Since Australians began ticking boxes in the same-sex marriage postal plebiscite, the ‘yes' vote has been regularly touted as a clear winner.

It had an air of inevitability, like Winx winning a third straight Cox Plate.

But suddenly, a group of academics at Griffith University have bucked the trend.

Analysing Twitter opinion, they have come to the conclusion that in fact, the ‘no' vote will edge ahead in a tight finish.

One of the problems with predicting poll outcomes is that people are often reluctant to say out loud what they really think about issues

David Tuffley and Bela Stantic used the same advanced data analysis techniques that correctly predicted Donald Trump's presidential election win in 2016.

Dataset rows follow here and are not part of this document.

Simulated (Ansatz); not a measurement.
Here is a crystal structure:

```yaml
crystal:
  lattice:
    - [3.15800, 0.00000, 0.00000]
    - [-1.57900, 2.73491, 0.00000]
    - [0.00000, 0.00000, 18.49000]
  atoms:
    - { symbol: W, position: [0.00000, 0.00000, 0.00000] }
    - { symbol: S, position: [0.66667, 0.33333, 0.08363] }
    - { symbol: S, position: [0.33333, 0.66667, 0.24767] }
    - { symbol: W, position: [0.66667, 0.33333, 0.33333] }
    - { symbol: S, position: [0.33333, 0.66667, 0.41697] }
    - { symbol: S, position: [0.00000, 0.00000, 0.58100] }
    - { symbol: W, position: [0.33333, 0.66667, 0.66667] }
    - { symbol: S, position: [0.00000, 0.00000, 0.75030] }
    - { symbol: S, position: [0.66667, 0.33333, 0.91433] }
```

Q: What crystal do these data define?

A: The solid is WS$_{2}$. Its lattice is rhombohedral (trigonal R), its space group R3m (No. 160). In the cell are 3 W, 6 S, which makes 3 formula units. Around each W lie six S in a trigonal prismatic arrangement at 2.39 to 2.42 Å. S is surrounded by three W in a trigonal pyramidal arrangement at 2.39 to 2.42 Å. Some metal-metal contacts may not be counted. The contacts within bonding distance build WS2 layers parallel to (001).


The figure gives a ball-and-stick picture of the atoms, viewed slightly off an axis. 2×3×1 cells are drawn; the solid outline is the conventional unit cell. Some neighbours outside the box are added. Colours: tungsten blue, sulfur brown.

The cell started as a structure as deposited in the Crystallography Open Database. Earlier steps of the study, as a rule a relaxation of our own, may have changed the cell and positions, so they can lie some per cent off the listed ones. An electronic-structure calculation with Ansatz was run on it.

And from studying more than 458,000 tweets, they believe the ‘yes' voters will only make up 49% of the returned ballots when the poll closes on November 7.

While 72% of tweets favoured same-sex marriage, less than 15% were sent by people over the age of 55, the Griffith University study shows.

Then, when the pair took the sentiment of unique users into account, the adjusted ‘yes' vote figure went from 72 to 57%.

Finally, when they took into account the low proportion of tweets from people over 55, and matched it against the 36% of the voter pool they represent, the support for ‘yes' dropped to 49%.

The pair said a major factor behind their predicted swing was the constraints of political correctness.

“So it is likely to be a close-run result, much closer than the earlier polls suggested, and leaning in the direction of ‘no',” Professor Stantic and Mr Tuffley said.

“One of the problems with predicting poll outcomes is that people are often reluctant to say out loud what they really think about issues.

“What people say online can often be more accurate than what they say to each other in this age of political correctness.”